Thursday, July 23, 2009

I finally snuggled a koala and other ill-recorded memories

Koala snuggling (or, basically, "holding") is forbidden in Victoria, unless you're a park ranger, or, at minimum, highly qualified koala reserve volunteer, you're limited to, dare I say, "first base"? I have been all acquirer to have a koala cuddle puddle in the more animal-rights-liberal state of Queensland. We headed up there for our combined scuba trip/modelling conference.

Tom's mom didn't know Tom had already committed to the conference when she bought her ticket to come out and visit us for three weeks, but it worked out well. She got to do some great snorkeling at the Great Barrier Reef and I got some variety in venues to show her around in.

One thing we have occasionally noticed is a psychic clash that can easily ensue between either 1) enjoying an experience or 2) adequately capturing it on film. Rarely do we find we are able to do both. For example, one bed and breakfast we stayed at in Mission Beach (just south of Cairns) is famous for its local Cassowary birds. When Mick and Sue, the hosts of the lodge, called us up from our rubber lobster search (a miniature treasure hunt through the rain forest, just behind their lodge), we had the treat of a lifetime to hand feed a female Cassowary, while her man-o-the-season was back sitting on the eggs. Male Cassowaries are smaller and less colorful, by the way, so we lucked out by meeting her. Of course my response was, "Honey, you are so much better at getting good shots with the camera, HERE!" (toss).

Later, when we were talking over highlights of the trip, Tom didn't remember much about the Cassowary...."I was kind of preoccupied trying to get pictures of it and it didn't really make much of an impression on me". This, a bird with a bright blue head which has a giant elephant toenail sticking out of it, not memorable?

Another phenomenon: when I reviewed images from the trip, including those his mom took, many of them smacked vaguely of the expressions I've seen Tom where through history, particularly between ages 9 and 23, where he only seemed to be able to muster the "I don't want a picture taken" look. It all kinda reminds me of one of my favorite websites, "Awkward Family Photos"...
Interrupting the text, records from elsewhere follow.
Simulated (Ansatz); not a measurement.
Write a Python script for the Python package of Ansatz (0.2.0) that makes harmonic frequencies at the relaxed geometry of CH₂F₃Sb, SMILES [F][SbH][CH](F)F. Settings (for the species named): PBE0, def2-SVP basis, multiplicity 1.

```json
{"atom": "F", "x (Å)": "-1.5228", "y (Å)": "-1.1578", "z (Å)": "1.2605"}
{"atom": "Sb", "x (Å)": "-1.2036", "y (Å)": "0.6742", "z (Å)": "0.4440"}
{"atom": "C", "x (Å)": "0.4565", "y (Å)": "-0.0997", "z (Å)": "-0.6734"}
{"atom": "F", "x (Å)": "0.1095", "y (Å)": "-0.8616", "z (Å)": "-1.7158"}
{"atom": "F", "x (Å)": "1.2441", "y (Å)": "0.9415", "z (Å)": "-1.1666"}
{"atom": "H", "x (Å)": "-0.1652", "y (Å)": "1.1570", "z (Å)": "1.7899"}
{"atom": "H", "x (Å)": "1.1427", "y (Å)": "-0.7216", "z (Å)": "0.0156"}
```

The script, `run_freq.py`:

For example, check out this gorgeous, yet camera avoidant teen:

Ruth and I visited an animal sanctuary while Tom was at his conference one day. For the low, low price of $20, I got to hold a koala and have a professional 8.5" x 11" photo taken. It all happened quite quickly and felt awkward. None of the intimacy I'd dreamt of for my first time. You know, in holding a koala. The ranger arranged me in a position, placed the marsupial and I was told to smile. My hair was in my face in an awkward way ("It looks like she has a giant birthmark on her face - her husband isn't going to like that photo at all!" - Ruth). The animal had a horrible musky smell that I adopted myself for the remainder of the day. We paid to have the photo retaken as Ruth dressed them down for the poor photography skills, but I was a bit traumatized by the whole encounter by that point.

It's funny, often photos don't do justice to what a glorious experience we actually had. Sometimes the act of recording the experience, or being the subject of someone else's desire to record it, changes the experience for the worse or even steals it altogether.

Sometimes it's the crappy memories that resonate the loudest some time later. At some point they stop being crappy memories and morph into good memories of crappish stuff that happened.

There's a lot of that in sailing as I remember...relatively few recollections of serene 73 degree days with easy jibes and calm waters...lots more running aground. Yet now it's easy to laugh when talking about it. As much as I treasure photographs as a valid record, in a way they aren't as objective as they seem. Maybe it's better to sometimes only capture the memories in our own minds and let our perceptions of events evolve over time?